We checked out the old boats on the Hyde Street Pier, then we walked up a serious hill to Ghiradelli Square (who can skip the chocolate?) From there we trekked all the way down to Pier 39 to see the throngs of sea lions. That was very amusing, as some were trying to sleep while others were barking and climbing all over the sleepers. There was some fighting, and we saw a couple of little babies as well as some enormous and ornery old males. After a quick lunch, we caught the F Market streetcar around the Embarcadero to the BART station, which we took back to Jeff's place in the Mission. We found that San Francisco public transit is incredibly convenient, with buses running every few minutes. It can also be quite economical, as we were able to use the transfers we got in the morning all day long.
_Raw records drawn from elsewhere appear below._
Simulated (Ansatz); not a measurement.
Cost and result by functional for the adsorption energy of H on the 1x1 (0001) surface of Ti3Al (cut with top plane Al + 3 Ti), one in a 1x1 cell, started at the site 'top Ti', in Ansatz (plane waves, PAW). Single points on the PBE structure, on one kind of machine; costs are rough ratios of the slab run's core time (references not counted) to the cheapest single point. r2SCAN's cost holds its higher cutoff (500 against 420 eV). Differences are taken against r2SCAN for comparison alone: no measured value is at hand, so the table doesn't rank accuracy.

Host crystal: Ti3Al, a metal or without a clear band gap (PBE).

In the late afternoon, we checked into the Queen Anne Hotel, a lovely bed and breakfast that used to be a girls' finishing school in the late 1800's. It been restored with beautiful antiques and reproductions to look roughly like it did back then, and our room had the highest ceiling of any room I've ever stayed in. We went to visit Bill's friend from high school, Rani, and met her husband Andrew. We had excellent pizza for dinner from a place around the corner from their house. We were exhausted from a very long day with a lot of walking, and went to bed early. Our room had a wood-burning fireplace, which we used before bed.

Monday, September 8, 2008

Day Three - Monterey Bay

We started the day at Point Lobos State Reserve. It was incredibly beautiful, and we took so many pictures that it's a shame we can only post a few here, but we will include a link to the album at the bottom of today's entry. We walked two different trails within the park, through wild countryside and cypress groves to the rocky shore. We saw tons of birds, one or two seals, and a bunch of sea lions which were barking loudly.



Being accustomed to the dry desert landscape in southern California, it is amazing to us to walk through such rich and varied landscapes. The trees were covered in multiple types of green moss and red lichen, and tufts of fluffy looking fibers were on many branches. Apart from the trails, Point Lobos has been left naturally wild. The trees with the ocean in the background looked like postcards, and every way we turned there was another amazing view.

We left Point Lobos and decided to catch a service at the Unitarian Universalist Church of Montery Peninsula. The grounds look very "natural" and there are various parking spots around the winding path, in groups of two or three. The sanctuary was nice inside as well, and the people were all quite welcoming. We asked about the large solar panel installation on the site and discovered that as a result, they normally have about a $9 annual net electrical bill! They are working for "Green Sanctuary" certification, and something tells us they are well on their way.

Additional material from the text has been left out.